File under: Eno

Three words: Music for Airports.

In some circles, comparing Radiohead’s Kid A, probably the most anticipated album of 2000, to Brian Eno’s quintessential long-player would be high praise.

But in reality, Kid A bears little resemblance to Music for Airports. Sure, both albums really go for that atmospheric, ambient experimentation, but there are enough A-to-B dissimilarities to make the comparrison a stretch. (Music for Airports didn’t have vocals, for one.)

Yet Kid A achieves the aesthetic for which Eno aimed with Music for Airports — it’s music that works only if you actively ignore it.

Sure, if you’re a Radiohead-phile, listening to Kid A with the aural equivalent of a fine-tooth comb may produce a really rewarding experience, but for the rest of us who stopped paying attention to the erstwhile art rocking quintet from England after 1993’s “Creep,” it’s the most ideal purchase.

Even when you put Kid A in the background of your consciousness, it’s studio savvy still manages to embed itself in your head. It’s one of the neatest tricks to come around in a long while — an album that leaves a lasting impression when you don’t remember ever hearing a single note of it.

Thom York integrates his voice with the rest of the band, de-emphasizing the role of “lead” vocalist on this disc. He could have been singing phenomes like the Cocteau Twins, and it would have made little difference to the outcome of the album.

Which is only partly true. When York repeatedly sings “Everything in its right place” over and over again, you wonder why he’s so insistent on making that assertion. On “The National Anthem,” most of the lyrics are obscured by heavy effects processing, but two words manage to reach out of the hazy fray: “So alone. So alone.”

It’s that well-timed minimalism that makes Kid A an effective work. Radiohead has created music that’s spare on the surface but rewarding on deeper levels.
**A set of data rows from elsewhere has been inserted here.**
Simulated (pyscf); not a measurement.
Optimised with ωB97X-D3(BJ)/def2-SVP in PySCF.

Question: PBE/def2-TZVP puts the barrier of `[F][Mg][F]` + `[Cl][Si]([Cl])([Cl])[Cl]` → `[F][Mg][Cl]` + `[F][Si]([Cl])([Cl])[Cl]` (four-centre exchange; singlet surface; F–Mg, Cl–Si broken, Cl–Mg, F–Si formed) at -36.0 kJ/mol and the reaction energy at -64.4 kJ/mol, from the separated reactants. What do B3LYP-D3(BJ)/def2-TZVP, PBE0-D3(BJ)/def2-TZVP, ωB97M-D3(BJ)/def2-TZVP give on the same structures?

P.S. You may not agree with his assessment, but Douglas Wolk of the Village Voice wrote one of the catchier leads for a Kid A review. To wit:

Maybe Radiohead had to destroy rock to save it, or maybe they had to destroy themselves in order to save themselves. In any case, with Kid A, they’ve given their core constituency the biggest, warmest recorded go-fuck-yourself in recent memory, a follow-up to OK Computer’s artistic and commercial breathrough that rejects as much of its form, method, sound, and scale as they’re capable of rejects. It’s … really different. And oblique oblique oblique: short, unsettled, deliberately shorn of easy hooks and clear lyrics and comfortable arrangements. Also incredibly beautiful.

Any album that does what Kid A does says “go fuck yourself” to just about everything. Praise be.